Assa Doron

Assa Doron's main areas of interest include, urban anthropology, development studies, the environment, and media and technology and public health. Much of his fieldwork was carried in Varanasi where he focused on the ritual economy of the river and questions of caste and identity politics in India. The study was published in the book, “Life on the Ganga” (Cambridge/Foundation 2013). His later work examined the wide adoption of mobile phones in India since the early 2000, and which led to a collaboration with historian Robin Jeffrey on a book titled, "The Great Indian Phone Book" (Harvard UP/C. Hurst, 2013 and published in India under the title Cellphone Nation). The book received wide international attention, with reviews in outlets including The Economist, The Wall Street Journal; Times Higher Education, Bloomberg, Economic & Political Weekly (EPW), Los Angeles Review of Books, India Today, LSE Review of Books, amongst others.

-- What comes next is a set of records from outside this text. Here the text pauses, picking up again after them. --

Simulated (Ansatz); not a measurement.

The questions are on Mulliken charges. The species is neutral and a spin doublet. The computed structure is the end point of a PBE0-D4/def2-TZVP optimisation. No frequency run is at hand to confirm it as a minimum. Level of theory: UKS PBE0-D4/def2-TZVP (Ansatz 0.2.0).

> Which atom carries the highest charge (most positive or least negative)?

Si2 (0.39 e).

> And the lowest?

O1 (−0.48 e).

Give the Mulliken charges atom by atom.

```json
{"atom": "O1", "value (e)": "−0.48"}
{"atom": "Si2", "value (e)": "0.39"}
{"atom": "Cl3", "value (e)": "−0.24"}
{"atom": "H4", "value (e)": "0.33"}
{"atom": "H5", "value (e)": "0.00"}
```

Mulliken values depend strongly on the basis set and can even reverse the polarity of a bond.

Doron and Jeffrey later co-authored "Waste of a Nation: Garbage and Growth in India" (Harvard University Press 2018) an interdisciplinary study of India’s changing relationship with waste. The book rIt was widely reviewed, including in Nature (‘beguiling and disturbing’), New Scientist (‘elegant and forceful’), Times Literary Supplement (‘admirably thorough…but also alive to a good story…’) The Australian (‘timely and incisive’), and The Wire (‘outstanding…engaging’). Doron's most recent book "A World of Resistance" (Belknap–Harvard University Press, 2026), co-authored with Alex Broom, looks at how everyday antibiotic use in India has become central to the global crisis of drug resistance.